‘Schitt’s Creek’ star pivots to Stephen King horror in ‘Chapelwaite’

Emily Hampshire listened to her agent when the script for horror series “Chapelwaite” arrived.

“When ‘Schitt’s Creek’ was over my agent was like, ‘I want you out of those plaids and baggy jeans,’ and I think putting me in a corset was the furthest she could take that,” said Hampshire about her segue from sardonic, flannel-wearing Stevie Budd on “Creek” to Rebecca Morgan in “Chapelwaite,” set in 1850s Maine and based on Stephen King’s short story “Jerusalem’s Lot.”

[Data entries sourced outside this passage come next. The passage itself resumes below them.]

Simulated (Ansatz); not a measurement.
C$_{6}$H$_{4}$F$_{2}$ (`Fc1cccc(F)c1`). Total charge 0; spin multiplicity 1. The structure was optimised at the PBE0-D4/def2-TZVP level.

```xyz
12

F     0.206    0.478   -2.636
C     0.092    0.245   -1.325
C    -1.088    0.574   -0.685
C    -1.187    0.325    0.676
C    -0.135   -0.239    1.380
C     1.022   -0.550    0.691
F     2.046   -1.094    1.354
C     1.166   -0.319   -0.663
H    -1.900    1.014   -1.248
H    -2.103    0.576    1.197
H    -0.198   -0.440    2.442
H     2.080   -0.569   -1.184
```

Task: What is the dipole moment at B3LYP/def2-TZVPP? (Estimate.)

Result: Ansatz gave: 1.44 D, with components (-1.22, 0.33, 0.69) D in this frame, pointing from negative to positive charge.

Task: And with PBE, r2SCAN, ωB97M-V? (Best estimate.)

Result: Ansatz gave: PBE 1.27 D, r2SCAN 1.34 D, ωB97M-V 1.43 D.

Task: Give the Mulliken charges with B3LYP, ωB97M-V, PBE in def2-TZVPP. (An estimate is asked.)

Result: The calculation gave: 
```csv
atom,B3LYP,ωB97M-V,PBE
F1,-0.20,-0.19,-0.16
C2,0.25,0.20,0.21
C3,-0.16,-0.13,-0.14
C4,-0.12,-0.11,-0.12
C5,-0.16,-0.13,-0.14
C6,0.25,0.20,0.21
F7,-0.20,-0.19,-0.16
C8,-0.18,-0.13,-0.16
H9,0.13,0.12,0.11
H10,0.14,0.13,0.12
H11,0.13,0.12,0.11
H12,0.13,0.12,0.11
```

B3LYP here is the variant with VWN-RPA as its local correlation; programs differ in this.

Premiering Sunday (Aug. 22) on Epix, the 10-episode series (shot in Halifax, Nova Scotia) revolves around Charles Boone (Oscar winner Adrien Brody), a brooding sea captain who returns with his two daughters (Jennifer Ens, Sirena Gulamgaus) and young son (Ian Ho) to the family’s spooky ancestral home, Chapelwaite, following the death of his wife. The Boones are both feared and reviled by the locals — the family’s spooky, tragic and cursed history dates back decades — and, sure enough, weird stuff starts to happen as soon as they move into the gothic-style mansion.

Photo of Adrien Brody as Charles Boone gazing out of a window from his spooky ancestral home, Chapelwaite.
Adrien Brody plays brooding sea captain Charles Boone, who moves into his ancestral home in Maine.
Chris Reardon/Epix

Hampshire’s Rebecca Morgan is a forward-thinking aspiring writer who’s working on her first assignment for Atlantic Monthly magazine. She embeds herself into the family under the guise of their governess to get the scoop on their troublesome past, which she hopes to publish in the periodical.

“I would describe her as a super-ambitious woman who’s ahead of her time,” Hampshire said. “What I loved about so many of Rebecca’s lines is that, while they’re said from her perspective in the 1850s, they’re so relevant today.

“What’s crazy is that, when [‘Chapelwaite’] came to me, I had just sold my own show [a revival of ‘Mary Hartman, Mary Hartman’] to Sony and I’m a writer on that for the first time,” she said. “At that time I was reading Stephen King’s book ‘On Writing.’ Then I read ‘Jerusalem’s Lot’ and saw that there’s no Rebecca Morgan in it..and I decided that, if Stephen King was a super-smart, educated woman in the 1850s, he would be Rebecca Morgan.”

Rebecca was incorporated into the script for “Chapelwaite” by series writers Jason and Peter Filardi. “They wrote Rebecca so intelligently — she want to Mount Holyoke [College] and I researched the school, which is so progressive, even to this day. It’s the first all-women’s school that allowed trans women and all their mandates are about women who are empowered and question authority and question the paradigms set up for them.

“So I felt like I didn’t need to add anything to Rebecca,” she said. “I just needed to rise up to the occasion.”

Photo of Emily Hampshire as Rebecca, walking down the main street of Preacher's Corner and holding a basket.
Rebecca walks down the main street of Preacher’s Corner in “Chapelwaite.”
Chris Reardon/Epix

“Chapelwaite” is Hampshire’s first costume drama as an adult, but she’s had experience in the genre dating back to her early acting days.

“When I was younger there used to be these things called ‘miniseries’ and they were usually set in the 1800s on a farm in Canada,” she said. “I got lots of those parts to play like the mother of seven children. I haven’t done this in a very long time but I love it. When I was a kid, I was obsessed with ‘Anne of Green Gables’ and I was sent to this camp where you spent a week living in the past — you sleep on hay, churn butter and go to a schoolhouse. I loved it — most kids wouldn’t, so don’t send your kids there.”

The interior scenes in the Chapelwaite house were shot on a studio set — as were the scenes in nearby town Preacher’s Corner — but the exteriors were shot outside of a real home. “It’s a house that was haunted, for real, and is now an air bnb where they have a story of everyone who lived in that house,” Hampshire said. “And everybody who lived there died tragically, and they’re still mad about it — doors slam randomly. It was surreal.”